RE: [xml] side effects of thread-enabling libxml2



Gary, Daniel,

My main concern is related to library maintainability. The 
code required to
make thread safe globals work is fairly complex already. The 
motivation
behind this code was to provide enough functionality to allow 
libxml2 to
get by until libxml3 came along. Trying to accomodate this 
request will make
the code more fragile, impact performance and maintainability.

Fairly complex, indeed, I agree. 
However, I'm not sure adding that small test on each
global access will really make it more complex
or impact performance.
[my use case does not require locking - see below]
 
I don't think that this request to support a new feature 
(i.e. non-global
globals) should be supported, since it's already catered for 
by compiling
the library with threads=no.

My use case (through the python bindings) is to set the globals 
in the "main thread", and still benefit of the thread safety 
feature(s) of libxml (i.e. the mutex in catalog.c).
I need threads=yes for that mutex, but I don't need
per-thread globals since they are never changed by
the threads. 

It's not thread safe if threads change the globals,
of course. But since libxml itself never changes the 
globals itself, it does not need
locking, assuming that client code sets the globals
in the main thread only. 

And that looks fairly easy to explain (it's already 
said in the documentation that the main thread must
call xmlInitParser before everything else, 
it would be easy to say the same is true
for globals if per-thread globals are disabled. 

All libxml2 users who are implementing their own 
threading/locking policy
on top of libxml2 MUST ensure that the library is compiled 
with threads=no.
This is really just a documentation problem for users of the library.

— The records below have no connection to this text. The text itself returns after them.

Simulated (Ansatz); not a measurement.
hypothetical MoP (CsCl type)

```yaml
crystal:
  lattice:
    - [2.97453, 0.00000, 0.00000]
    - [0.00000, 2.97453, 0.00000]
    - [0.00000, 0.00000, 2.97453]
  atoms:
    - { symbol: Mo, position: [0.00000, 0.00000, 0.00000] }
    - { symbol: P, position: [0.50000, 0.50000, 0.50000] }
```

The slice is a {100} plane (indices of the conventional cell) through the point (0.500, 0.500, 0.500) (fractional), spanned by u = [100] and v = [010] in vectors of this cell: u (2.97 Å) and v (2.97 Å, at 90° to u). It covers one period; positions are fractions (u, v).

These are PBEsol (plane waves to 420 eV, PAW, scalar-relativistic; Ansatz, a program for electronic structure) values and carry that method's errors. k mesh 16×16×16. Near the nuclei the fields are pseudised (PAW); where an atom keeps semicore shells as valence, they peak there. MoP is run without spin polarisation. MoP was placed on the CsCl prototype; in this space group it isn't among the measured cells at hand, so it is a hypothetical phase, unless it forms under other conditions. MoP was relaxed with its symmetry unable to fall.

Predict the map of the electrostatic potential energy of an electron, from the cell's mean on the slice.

Isn't it also a packaging and deployment problem? 
On Linux, libxml2 is a shared package, and I started this discussion
because I fear that my sysadmin will deploy libxml2 with-threads=yes,
thereby changing the behaviour of my app.
 
Daniel's suggestion to initialize the per-thread globals from
the values in the main thread would ensure unchanged behaviour
for a non-thread-aware client. But, as he said, that would require 
locking too if clients are allowed to change the globals when threads
are running. Also, it would slightly change the behaviour
(since the initial value of per thread globals would be different)
-- however I don't think that behaviour is explicitly documented.